Isla Vista shooting suspect talked of ‘slaughtering all of you’
In some mass shootings, authorities search for a motive.
But in the case of the suspect in Friday’s rampage at Isla Vista near UC Santa Barbara, that appears not to be the case.
The suspect, Elliot Rodger, left videos and a long written statement in which he details his plans and talks about feeling alienated and enraged.
“I’ll take great pleasure in slaughtering all of you. You will finally see that I am in truth the superior one, the true alpha male,” he says in one video. “Yes, after I have annihilated every single girl in the sorority house I’ll take to the streets of Isla Vista and slay every single person I see there.”
He also outlined his intentions to kill in a 137-page document that he sent Friday night, shortly before the killings, to someone he knew from an online bodybuilding forum.
Rodger was named by authorities as the suspect in Friday’s homicidal rampage that left six people and the gunman dead. He said in a video posted the day the shots were fired: “I will be a god compared to you. You will all be animals. You are animals, and I will slaughter you like animals. I hate all of you. Humanity is a disgusting, wretched, depraved species.… I’ll be a god exacting my retribution on all those who deserve it and you do deserve it just for the crime of living a better life than me.”
The videos, with titles such as “Life is so unfair because girls don’t want me” and “Balcony Vlog, reminiscing about Childhood,” show a bitter young man who struggled with adolescence and tried hard to fit in at college. He said he considered himself better than others and should not be rejected by women.
“I’m such a magnificent guy. I’m beautiful, you can’t deny that… I’m civilized, intelligent, sophisticated. I have a sense of style, yet you girls don’t see it,” said Rodger, who law enforcement officials said was a student at Santa Barbara City College.
“Whenever I drive through this college town called Isla Vista, which is just right next to UCSB, I see so many hot beautiful blond girls walking with absolute, stupid obnoxious-looking [men]. And I can’t help but think how wrong that is. Those beautiful blond girls should be walking with me, not those brutes.”

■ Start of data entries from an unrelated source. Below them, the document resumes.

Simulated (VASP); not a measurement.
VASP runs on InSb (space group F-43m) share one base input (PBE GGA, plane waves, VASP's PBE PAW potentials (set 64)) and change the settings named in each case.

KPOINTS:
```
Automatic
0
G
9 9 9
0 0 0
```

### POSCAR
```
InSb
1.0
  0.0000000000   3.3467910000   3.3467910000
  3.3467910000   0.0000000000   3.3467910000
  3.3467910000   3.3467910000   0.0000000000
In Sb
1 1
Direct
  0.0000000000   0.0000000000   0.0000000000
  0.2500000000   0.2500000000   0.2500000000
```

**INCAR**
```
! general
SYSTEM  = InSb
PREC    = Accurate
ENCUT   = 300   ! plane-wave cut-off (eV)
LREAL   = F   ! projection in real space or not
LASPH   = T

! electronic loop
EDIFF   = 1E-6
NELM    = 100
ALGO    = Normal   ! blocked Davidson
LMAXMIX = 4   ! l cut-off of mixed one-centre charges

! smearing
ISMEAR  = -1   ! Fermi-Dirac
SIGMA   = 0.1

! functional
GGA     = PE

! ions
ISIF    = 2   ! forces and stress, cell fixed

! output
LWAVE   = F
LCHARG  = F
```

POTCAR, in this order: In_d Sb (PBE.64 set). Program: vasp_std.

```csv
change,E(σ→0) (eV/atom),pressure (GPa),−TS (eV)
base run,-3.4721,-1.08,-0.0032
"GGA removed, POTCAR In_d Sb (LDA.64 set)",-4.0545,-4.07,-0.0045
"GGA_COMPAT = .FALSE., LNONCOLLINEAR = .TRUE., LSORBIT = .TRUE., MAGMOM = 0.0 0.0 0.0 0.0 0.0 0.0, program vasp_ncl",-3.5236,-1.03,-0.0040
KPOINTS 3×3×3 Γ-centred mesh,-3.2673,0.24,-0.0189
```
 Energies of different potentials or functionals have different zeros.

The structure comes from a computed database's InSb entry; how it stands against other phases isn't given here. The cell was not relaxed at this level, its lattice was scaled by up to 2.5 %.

Filming mostly from the driver’s seat of a car, Rodger talks about how rejection from women has formed his world view: “This world is so twisted. It’s so cruel. And you girls make it cruel. And you girls have starved me of sex, and enjoyment and pleasure for my entire youth. You’ve taken eight years away from my life. Eight years I will never get back. Do you know how much misery you’ve caused me?”
Rodger said in his videos and social media profiles that he is 22, half Asian and born in the U.K. He moved to the U.S. when he was 5 years old and grew up in Calabasas and Woodland Hills.
His “bragging rights” include travels to 10 different countries, walking the red carpet at the “Hunger Games” premiere and attending the red carpet premieres of all the “Star Wars” prequels, according to his Google+ page.
Rodger is the son of Peter Rodger, who was an assistant director on the 2012 film “Hunger Games.” Peter Rodger also directed the 2009 documentary “Oh My God,” in which various people were asked, “What is God?”
Peter Rodger said through an attorney that he believes his son is the suspect. “I cannot confirm that but we believe it,” the attorney, Alan Shifman, told reporters outside the father’s home in Woodland Hills.
“The Rodger family offers our deepest compassion and sympathies to the families involved in this terrible tragedy. We are experiencing the most inconceivable pain and our hearts go out to everyone involved,” the family said in a statement.
A law enforcement source confirmed that Rodger is believed to have been the shooter.
Some longtime neighbors were surprised that a boy like Elliot Rodger could be capable of Friday’s shooting rampage, which Santa Barbara County sheriff’s officials have described as what appears to be “premeditated mass murder” and “the work of a mad man.”
Neighbor Boris Bakalinsky said he knows the son as well as his father, who has lived in the neighborhood for about 20 years.
“The boy, it’s just shocking; we just never expected it,” Bakalinsky said.
He said Elliot Rodger was always quiet but very polite, saying hello every time he walked his dog in the neighborhood. He said he thinks he lived part-time with his father, who was separated from his wife.
He said Peter Rodger dedicated his life to his kids and was always with his family. Bakalinsky said he told the young man, “Listen, you have to look at your father, he’s a nice father, and follow his example.”
Police have been analyzing the videos posted by Elliot, including his most recent video titled “Elliot Rodger’s Retribution,” in which he threatens violence.
At the end of his sweeping statements in the retribution video, Rodger laughs.
“You forced me to suffer all my life, now I will make you all suffer. I waited a long time for this. I’ll give you exactly what you deserve, all of you.”